Married Couple Represented as Ares and Aphrodite

Inv. Scu 652

This statue group depicts the Emperor Marcus Aurelius and his wife Faustina the Younger costumed as the Greek deities Ares (god of war) and Aphrodite (goddess of love).

Scholars believe the statues were modeled after two famous sculptures, the Borghese Ares and the Aphrodite of Capua.

The design of the male figure follows that of the model very closely: the god/emperor is depicted nude, with the exception of the chlamys or cloak that is draped over the top of his chest.

He stands in a contrapposto pose, with his right leg advanced in front and his weight resting on the left leg. In his right hand he carries a long lance and on his head he wears a helmet with a high crest.

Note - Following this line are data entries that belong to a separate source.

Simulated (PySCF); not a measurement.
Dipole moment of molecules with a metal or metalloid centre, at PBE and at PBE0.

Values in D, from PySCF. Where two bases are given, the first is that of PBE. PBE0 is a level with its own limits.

The female figure is shown reaching towards Ares with long arms, as if to embrace him.

She resembles the Capuan Aphrodite with the exception of her clothing; the goddess is traditionally shown nude, but here she wears a thin chiton and himation (mantle) that cling to her upper torso and envelops her lower body in a mass of pleated fabric.

It is possible that this work was commissioned upon the occasion of the marriage of Marcus Aurelius and Faustina the Younger in the year 145 A.D.

The work comes from the necropolis of Isola Sacra, at Ostia.